Case Study::why batching requests is faster than making many individual requests. - KeynesYouDigIt/Knowledge GitHub Wiki

Vince comments This case is studied in node, but appears to apply to any system that allocates any resources on a per-request basis

TLDR highlight - So by batching requests, we are allowing them adequate time to complete before allocating new resources for the next group. Which in the latter case, can drastically speed up execution times, and in the former case, can prevent our process from being killed part way through it's execution.

Whole comment -

Mikey Sleevi

There are many records that need to move from a NoSQL instance into a SQL instance. I am going to ignore the database components of this transaction, although I suspect this would have gone much faster with a few UPDATEs handling 100K records at a time. We are going to talk about why it is a problem to have too many Promises at once. I will try to reference as much material as I can going through this, but if you need further clarification just ask. We have to start with a bit of background here, just so we are all on the same playing field. Node.js, at it's core, is a combination of a few different things. The two main things we are going to talk about are the engine (in this case, V8) and the event loop (in this case, libuv). In general, most of the stuff you read about the event loop is wrong. The event loop has 7 phases (not 4!), however 2 of them are ignored and one is more of a background process in Node.js. Those phases are (ref: https://github.com/libuv/libuv/blob/v1.x/src/unix/core.c#L369-426)...
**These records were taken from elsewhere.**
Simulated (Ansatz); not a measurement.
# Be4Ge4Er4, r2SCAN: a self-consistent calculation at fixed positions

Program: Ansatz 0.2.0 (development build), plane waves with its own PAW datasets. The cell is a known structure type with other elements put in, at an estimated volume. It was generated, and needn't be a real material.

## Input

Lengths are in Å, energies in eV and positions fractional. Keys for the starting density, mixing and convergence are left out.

   ┌───────────────────────────┐
┌─>│           timers          │
│  └─────────────┬─────────────┘
│  ┌─────────────┴─────────────┐
│  │     pending callbacks     │
│  └─────────────┬─────────────┘
│  ┌─────────────┴─────────────┐
│  │       idle, prepare       │
│  └─────────────┬─────────────┘      ┌───────────────┐
│  ┌─────────────┴─────────────┐      │   incoming:   │
│  │           poll            │<─────┤  connections, │
│  └─────────────┬─────────────┘      │   data, etc.  │
│  ┌─────────────┴─────────────┐      └───────────────┘
│  │           check           │
│  └─────────────┬─────────────┘
│  ┌─────────────┴─────────────┐
└──┤      close callbacks      │
   └───────────────────────────┘

However, Node.js will "ignore" Idle & Prepare and Pending is used for handling some callbacks that aren't scheduled by the programmer (like ECONNREFUSED). Those phases can be more or less ignored, the remaining phases and there uses are (ref: https://nodejs.org/en/docs/guides/event-loop-timers-and-nexttick/):

So, while we talked a bit about the background of libuv and the Node.js specific implementation of the event loop produced by the library. We haven't gotten to the V8 side of things. Which encompasses the other half of our background. In order to dive into the V8 side of things, we need to talk about an important concept in Node.js called a Promise .

Node.js was not designed to support Promises from the beginning (added 6 years after node was first intro'd), and in fact, libuv has no notion of a Promise and instead still relies on good ol' callbacks. So, they needed a way to execute these Promises. And thus, they made their way into something called the "Promise Microtask Queue" in V8 (ref: https://github.com/v8/v8/blob/6.8.275.24/src/builtins/builtins-internal-gen.cc#L878, as a note here, if you unfamiliar with C or C++, there is a lot of "template" or "metatemplate" programming that occurs, this is more or less generating code from other code). From here, we have to get a bit specific. This next section is only going to apply to versions of Node.js 11 or higher, if we want to talk about what's changed here is a reference we can start with: https://github.com/nodejs/node/issues/22257.

There are two major Microtask queues, the one for nextTick() and for Promise. We are mostly interested in the Promise queue, but everything applies to the nextTick() queue as well.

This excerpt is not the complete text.